John Adams II and Mary Catherine Hellen
The seduction of a president's son
There is a curious thread linking the first White House wedding to the second. Louisa Adams, wife of then Secretary of State John Quincy Adams, returned home from one of the Monroe receptions in disgust and disappointment. “I didn’t get a bit of cake and Mary had none to dream on.” The Mary she referred to was her niece, the same Mary Catherine Hellen who would one by one win the hearts of each of the Adams’ sons. When her parents had died, Mary along with her siblings was brought into the Adams’ household. She was an impressionable thirteen years old when her aunt came home with stories of the biggest social event of their day, the White House wedding of Maria Monroe, and Louisa’s excitement must have made an impression.
Within two years, Mary Catherine Hellen was a beauty in her own right and possessed of a flirtatious and beguiling instinct for seduction that would reduce the three Adams’ brothers to sniveling desperation. Charles was conquered first and then dropped for older brother, George Washington Adams. A bitter, rejected Charles described her as “one of the most capricious women that were ever formed in a capricious race.” She became engaged to George, who would postpone the wedding to please his parents and finish his education. It would prove to be fatal for their relationship. Mary, whatever her best intentions may have been, was not one to wait.
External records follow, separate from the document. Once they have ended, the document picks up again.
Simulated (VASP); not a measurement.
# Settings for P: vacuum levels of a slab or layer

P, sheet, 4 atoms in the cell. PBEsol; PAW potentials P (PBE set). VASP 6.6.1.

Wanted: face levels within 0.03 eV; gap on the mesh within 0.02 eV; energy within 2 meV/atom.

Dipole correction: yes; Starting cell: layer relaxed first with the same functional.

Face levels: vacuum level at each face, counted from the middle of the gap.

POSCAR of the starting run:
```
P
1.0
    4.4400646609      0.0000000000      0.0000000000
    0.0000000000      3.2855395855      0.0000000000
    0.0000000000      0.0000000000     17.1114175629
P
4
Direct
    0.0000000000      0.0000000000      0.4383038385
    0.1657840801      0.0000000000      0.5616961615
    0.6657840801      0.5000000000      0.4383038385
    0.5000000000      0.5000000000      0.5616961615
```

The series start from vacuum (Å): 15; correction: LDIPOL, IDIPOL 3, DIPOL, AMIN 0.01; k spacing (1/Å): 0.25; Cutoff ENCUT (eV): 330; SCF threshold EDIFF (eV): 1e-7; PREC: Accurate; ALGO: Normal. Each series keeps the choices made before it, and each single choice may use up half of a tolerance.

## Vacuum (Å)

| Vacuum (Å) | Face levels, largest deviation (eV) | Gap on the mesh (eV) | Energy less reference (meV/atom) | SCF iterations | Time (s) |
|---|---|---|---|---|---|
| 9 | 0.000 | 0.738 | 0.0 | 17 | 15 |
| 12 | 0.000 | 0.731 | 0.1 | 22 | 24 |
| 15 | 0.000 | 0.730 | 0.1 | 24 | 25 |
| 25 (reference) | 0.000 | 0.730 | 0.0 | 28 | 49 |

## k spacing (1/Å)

Ironically, John Adams II, who was expelled from Harvard, would be the winner in this bachelor derby. Described as “arrogant” and “brusque” when compared to older brother George, the brilliant and sensitive poet, young John Adams was brought back to the White House as his father’s secretary, where day-to-day contact with Mary soon prompted whispers and mutterings that grew with each successive week. In 1927, alarmed that the relationship between Mary and her son was racing toward consummation, Louisa urged the president to have the couple get married immediately, but John Quincy would not consent.
They were finally married on February 25, 1828. True to the fantasies Mary Hellen must have held since age thirteen, the second White House wedding was almost a recreation of the Maria Monroe experience. Once more they used the Elliptical Drawing Room, today’s Blue Room. Much of the same furniture and candelabras was employed, and the same Rev. William Hawley officiated. With the sudden death and funeral of General Brown of the Army, there was even an untimely passing of an American hero to force flags to half-mast and the cancellation of some receptions. Making one improvement on the Monroe affair, the Adams’ wedding provided lots of cake for everyone.
Still, the White House was once again denied a truly grand wedding. The cloud surrounding the jilted brothers hovered over the affair. Neither Charles nor George W. attended, and the list of invited guests was kept short. Louisa wrote Charles the next day, suggesting that “Madame is cool easy and indifferent as ever” and that his brother John was not to be envied, for he “looks already as if he had all the cares in the world upon his shoulders and my heart tells me that here is much to fear.” The First Lady was sick for days after.
In the aftermath of the second White House wedding, George Washington Adams would begin his descent into alcoholism and depression, dying little more than a year later, a suicide or accidental drowning. He was twenty-eight. The groom John Adams II, who would be the only presidential son ever married in the White House, would fail at business and die an alcoholic at age thirty-one. Heartbroken, rejected suitor Charles Francis would go on to a distinguished career that, with a little luck, might have produced a third Adams presidency. And, finally, the vivacious, carefree Mary Catherine Hellen would live with the former President and First Lady to the end of their days, running their household and tending to their needs. She would even outlive her own two daughters, witnessing yet two more White House weddings before her death in 1870.